Okay and now what? I don't undersand this endless twaking and experimenting to replicate someone's tone. Kinda distracts from the original mission of picking up the guitar.
Okay and now what? I don't undersand this endless twaking and experimenting to replicate someone's tone. Kinda distracts from the original mission of picking up the guitar.
Who are you to decide what "the original mission of picking up the guitar" is? My guess is that an awful lot of kids picked up the guitar because they wanted to be like Eddie van Halen.As for copping tones, that can be useful for cover bands, training one's ears, or for the pure fun of it.

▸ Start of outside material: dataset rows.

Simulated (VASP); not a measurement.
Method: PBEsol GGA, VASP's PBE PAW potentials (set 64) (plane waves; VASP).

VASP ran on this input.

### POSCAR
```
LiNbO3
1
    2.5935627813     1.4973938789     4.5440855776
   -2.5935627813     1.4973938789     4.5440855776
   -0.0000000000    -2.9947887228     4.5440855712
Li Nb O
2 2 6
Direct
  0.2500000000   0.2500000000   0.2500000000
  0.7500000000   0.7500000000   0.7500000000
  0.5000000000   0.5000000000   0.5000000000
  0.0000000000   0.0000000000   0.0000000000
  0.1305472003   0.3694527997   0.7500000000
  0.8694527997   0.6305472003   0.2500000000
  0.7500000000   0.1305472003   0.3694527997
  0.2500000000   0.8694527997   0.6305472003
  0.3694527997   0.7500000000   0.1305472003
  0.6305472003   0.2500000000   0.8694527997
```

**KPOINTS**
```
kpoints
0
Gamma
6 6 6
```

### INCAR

Okay and now what? I don't undersand this endless twaking and experimenting to replicate someone's tone. Kinda distracts from the original mission of picking up the guitar.
Triple L, if you are into tone copping so much, there is a guy at Gearslutz who ran a contest last year on replicating Steve Vai's tone in Passion and Warfare. He offered cash money from 7 dollars to 700 dollars based on how close you manage to cop up Steve's tone.
He actually went out and bought Ibanez Universe reissue and a bunch other pricey gear for this project. I don't know if the contest has ended, you might want to check it out.
I don't know, to me someone who spends his/ her time trying out gear, tweaking controls, tinkering with pickup, modifying gear, etc. is not a guitar player (let alone a musician), but an engineer.
Me I have no interest in tweaking.
I think you confuse 'playing like Eddie' with 'sounding like Eddie'.
I don't know, to me someone who spends his/ her time trying out gear, tweaking controls, tinkering with pickup, modifying gear, etc. is not a guitar player (let alone a musician), but an engineer.
That's my opinion, so who gives a f**k, right?
Me I have no interest in tweaking. My setting change is pretty much cutting/ boosting the 4khz slider on my dbx. But again, that's just me, you can agree or disagree.